Prediction and Classification¶
One common use of data is to train a program to make predictions. For example, a supermarket would like to predict the likely sales of milk in its store, so that it can keep enough inventory to avoid disappointing customers, but not so much that some of the milk goes unsold and spoils. By analyzing past sales, at a particular store and other similar stores, it may be able to produce a predictive model. Some of the features, or independent variables, that help predict upcoming sales might include the recent and predicted future weather and any sale prices the store has advertised.
Sometimes, computer-based prediction is helpful not just for future events, but as a way to save human labor in analyzing large datasets. For example, suppose a company has just introduced a new product, say a new smartphone model. Lots of blogs and tweets mention the product, perhaps hundreds of thousands of mentions in all. If the company wants to get an overall sense of the sentiment of consumer response to the product, it may want to run a computer program that processes all of the posts that mention the product, and compute a sentiment score for each post, with positive scores indicating a favorable reaction and negative scores an unfavorable reaction. We would first have trusted people label some posts as to how favorable or unfavorable they are. Those labeled posts would then be used to train a prediction program, by identifying features that are common in the favorable posts but not in the unfavorable posts. For example, the presence of the word “wonderful” might be an indicator of an overall favorable post while the presence of “disappointed” might indicate an unfavorable post. Once the scoring program is trained, it can be run against all the posts, far more than humans could label by hand.
Classification is a special case of prediction. In this case, the outcome to be predicted is one of a set of discrete labels. For example, rather than predicting the number of gallons of milk a classifier might output one of three discrete labels, “low”, “medium”, or “high”. Rather than predicting a favorability score for posts, a classifier might predict either “favorable” or “unfavorable”. When there are only two possible labels, it is called binary classification.
There are a variety of algorithms available for training classifiers and other predictors, and they vary in their mathematical and computational sophistication. Some techniques for training classifiers include decision trees and support vector machines. You might learn about these in a future course on data mining or machine learning.

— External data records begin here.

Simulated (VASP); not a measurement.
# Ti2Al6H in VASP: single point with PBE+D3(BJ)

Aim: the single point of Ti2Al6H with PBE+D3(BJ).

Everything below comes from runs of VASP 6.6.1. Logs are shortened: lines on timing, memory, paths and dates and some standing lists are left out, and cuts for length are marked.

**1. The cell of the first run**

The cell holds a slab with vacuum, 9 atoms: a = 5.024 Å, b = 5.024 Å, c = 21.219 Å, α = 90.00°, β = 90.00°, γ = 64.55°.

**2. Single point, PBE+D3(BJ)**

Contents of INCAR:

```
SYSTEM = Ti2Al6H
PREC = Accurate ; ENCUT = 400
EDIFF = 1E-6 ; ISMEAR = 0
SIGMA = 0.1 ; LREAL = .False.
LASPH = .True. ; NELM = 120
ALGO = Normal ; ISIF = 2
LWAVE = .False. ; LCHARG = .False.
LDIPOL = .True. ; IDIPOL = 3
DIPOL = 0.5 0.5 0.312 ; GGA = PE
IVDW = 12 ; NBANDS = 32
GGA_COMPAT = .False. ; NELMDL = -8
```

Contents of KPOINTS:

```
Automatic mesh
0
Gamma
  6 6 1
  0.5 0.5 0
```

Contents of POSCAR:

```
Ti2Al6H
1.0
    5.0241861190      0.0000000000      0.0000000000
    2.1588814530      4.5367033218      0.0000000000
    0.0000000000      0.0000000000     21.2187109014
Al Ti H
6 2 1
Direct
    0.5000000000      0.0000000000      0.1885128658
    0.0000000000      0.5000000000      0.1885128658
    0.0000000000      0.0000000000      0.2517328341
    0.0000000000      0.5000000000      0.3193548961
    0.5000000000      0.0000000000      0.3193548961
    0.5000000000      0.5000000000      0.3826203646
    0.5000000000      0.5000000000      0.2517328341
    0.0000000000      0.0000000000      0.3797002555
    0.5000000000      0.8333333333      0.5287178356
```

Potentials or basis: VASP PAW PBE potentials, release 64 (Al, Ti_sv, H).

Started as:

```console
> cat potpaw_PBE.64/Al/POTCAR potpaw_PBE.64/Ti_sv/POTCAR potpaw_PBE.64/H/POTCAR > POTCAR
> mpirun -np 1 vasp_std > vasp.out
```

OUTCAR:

If you’ve already had a statistics course that covers linear regression, you have already seen one approach for training a predictor. With regression, you take a table of data, with one column representing the outcome or dependent variable, and the other columns representing features or independent variables. For example, the dependent variable might be milk sales and the independent variables weather conditions and whether the price is discounted. When you “run a regression”, you are using the table of past data as training examples, generating a “best fit” set of coefficients that express how much the values of each of the independent variables contributes to the value of the dependent variable. You can then use those coefficients to make predictions “out of sample”, predicting how much milk will sell even for a combination of weather and sale prices that has not been directly observed in the past.
In this chapter, we will focus on particularly simple prediction algorithms that consist of an ordered collection of independent if-then rules. They will help you understand the concepts of using data to train a prediction program which then makes predictions. This should provide you with a good foundation for later courses where you may encounter the same idea but using more complicated mathematics and algorithms.